3950 RCA Boulevard, Suite 5001
Palm Beach Gardens, Florida 33410
Attention: Mr. Edwin B. Spievack
Gentlemen:
Reference is hereby made to that certain Letter of Intent
(the "Letter of Intent") dated September 3, 1995 between TPI
Enterprises, Inc. ("TPI") and Shoney's, Inc. ("Shoney's") relating
to the proposed merger of TPI with a subsidiary of Shoney's. The
purpose of this Amendment to the Letter of Intent (the "Amendment")
is to amend certain provisions of the Letter of Intent as set forth
herein.
Except as expressly modified in this Amendment, the terms
and provisions of the Letter of Intent remain in full force and
effect. All capitalized terms used but not defined herein shall
have the meanings ascribed to them in the Letter of Intent.

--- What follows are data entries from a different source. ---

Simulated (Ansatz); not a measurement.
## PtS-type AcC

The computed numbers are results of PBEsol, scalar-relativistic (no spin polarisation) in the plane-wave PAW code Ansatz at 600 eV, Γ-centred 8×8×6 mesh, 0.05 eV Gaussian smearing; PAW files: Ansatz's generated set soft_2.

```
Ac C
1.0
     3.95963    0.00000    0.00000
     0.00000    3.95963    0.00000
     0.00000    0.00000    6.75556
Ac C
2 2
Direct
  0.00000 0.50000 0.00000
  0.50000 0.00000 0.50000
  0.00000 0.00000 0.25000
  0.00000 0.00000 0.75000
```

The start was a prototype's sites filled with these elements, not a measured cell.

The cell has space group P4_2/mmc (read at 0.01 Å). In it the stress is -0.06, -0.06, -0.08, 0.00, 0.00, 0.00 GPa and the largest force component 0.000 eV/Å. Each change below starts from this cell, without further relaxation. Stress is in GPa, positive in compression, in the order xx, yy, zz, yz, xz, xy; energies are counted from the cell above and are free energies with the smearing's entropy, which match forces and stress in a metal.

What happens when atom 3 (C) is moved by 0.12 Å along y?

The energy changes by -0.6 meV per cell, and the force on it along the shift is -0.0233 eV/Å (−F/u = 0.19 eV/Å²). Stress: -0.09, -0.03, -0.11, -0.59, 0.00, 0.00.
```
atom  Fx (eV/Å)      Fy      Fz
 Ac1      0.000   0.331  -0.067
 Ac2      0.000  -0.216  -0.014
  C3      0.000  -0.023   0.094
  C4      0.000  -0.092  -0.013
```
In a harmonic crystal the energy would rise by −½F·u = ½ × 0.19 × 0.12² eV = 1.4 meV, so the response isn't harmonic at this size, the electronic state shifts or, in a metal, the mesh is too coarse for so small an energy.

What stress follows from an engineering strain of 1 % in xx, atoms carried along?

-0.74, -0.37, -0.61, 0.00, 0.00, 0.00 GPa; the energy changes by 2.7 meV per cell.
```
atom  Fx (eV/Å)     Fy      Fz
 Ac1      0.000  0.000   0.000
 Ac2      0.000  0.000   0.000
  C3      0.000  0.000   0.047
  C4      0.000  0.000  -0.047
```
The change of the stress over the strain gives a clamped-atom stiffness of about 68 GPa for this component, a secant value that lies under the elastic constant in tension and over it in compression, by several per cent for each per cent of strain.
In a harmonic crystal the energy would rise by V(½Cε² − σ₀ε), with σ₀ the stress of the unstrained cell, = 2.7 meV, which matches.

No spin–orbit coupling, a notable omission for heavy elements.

1. TPI and Shoney's hereby agree that if a definitive
merger agreement is not entered into by November 30, 1995 or such
other date as shall be mutually agreed in writing by TPI and
Shoney's (the "Expiration Date"), the Letter of Intent, as amended
by the Amendment, shall be terminated.
2. TPI and Shoney's hereby agree that the Closing shall
occur on or before March 31, 1996.
3. TPI hereby agrees that the term of Section 6.1 of the
Letter of Intent shall be extended without interruption from
September 3, 1995 until the Expiration Date. Shoney's hereby agrees
that the term of Section 6.2 of the Letter of Intent shall be
extended without interruption from September 3, 1995 until the
Expiration Date.
4. TPI hereby agrees that the term of Section 7 of the
Letter of Intent shall be extended until the Expiration Date.
If the foregoing is acceptable to you, please so indicate
by signing a copy of this Amendment on page two where indicated and
returning it to the undersigned.
Very truly yours,
SHONEY'S, INC.
By: /s/ W. Craig Barber
W. Craig Barber
Senior Executive
Vice President and
Chief Financial Officer
Accepted and agreed to as of
this 1st day of November, 1995:
TPI ENTERPRISES, INC.
By: The Special Committee of the
Board of Directors of TPI Enterprises, Inc.